Sheriff Joe provides fodder for a Pulitzer
There has been a lot of advocacy over the past several weeks focused on holding the Sheriff of Maricopa County, Arizona, accountable. The Sheriff’s misdeeds have come to light in part thanks to the investigative reporting of two reporters from the East Valley Tribune (Mesa, AZ)—Ryan Gabrielson and Paul Giblin. These two reporters shared the Pulitzer Prize for their reporting on the Sheriff’s office and its “focus on immigration enforcement and how it endangered investigation of violent crime and other aspects of public safety.” You can read the series of articles, Reasonable Doubt, here.

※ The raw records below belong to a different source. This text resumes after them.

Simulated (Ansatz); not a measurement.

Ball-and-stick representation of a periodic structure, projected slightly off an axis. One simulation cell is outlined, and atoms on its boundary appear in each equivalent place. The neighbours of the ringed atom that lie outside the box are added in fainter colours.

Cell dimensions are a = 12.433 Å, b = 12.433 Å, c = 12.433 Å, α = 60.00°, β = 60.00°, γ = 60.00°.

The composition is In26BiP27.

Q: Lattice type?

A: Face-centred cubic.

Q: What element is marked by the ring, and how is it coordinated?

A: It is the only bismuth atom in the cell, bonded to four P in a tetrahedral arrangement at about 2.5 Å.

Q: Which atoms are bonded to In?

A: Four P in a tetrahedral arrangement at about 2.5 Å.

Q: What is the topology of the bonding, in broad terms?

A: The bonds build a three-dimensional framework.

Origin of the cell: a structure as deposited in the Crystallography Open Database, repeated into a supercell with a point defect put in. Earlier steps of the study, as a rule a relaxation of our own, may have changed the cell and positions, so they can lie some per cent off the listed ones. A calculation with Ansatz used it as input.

Photographer documents disaster in Haiti
Another issue on which there has been a lot of advocacy over the past several weeks is Temporary Protected Status for nationals of Haiti. The Pulitzers touched this issue as well. Miami Herald photographer Patrick Farrell won the Pulitzer Prize in the category of breaking news photography “for his provocative, impeccably composed images of despair after Hurricane Ike and other lethal storms caused a humanitarian disaster in Haiti.”
See his photographs here.
The Florida Immigrant Advocacy Center put out a Press Release about the prize, noting that Farrell’s photographs powerfully make the case that Haitians should not be sent back to Haiti at this time.
Recently, Secretary of State Hillary Clinton was in Haiti, and told reporters that the administration is considering granting TPS to Haitians in the U.S., so that they can continue to send money home to help that nation recover from the storms of last year.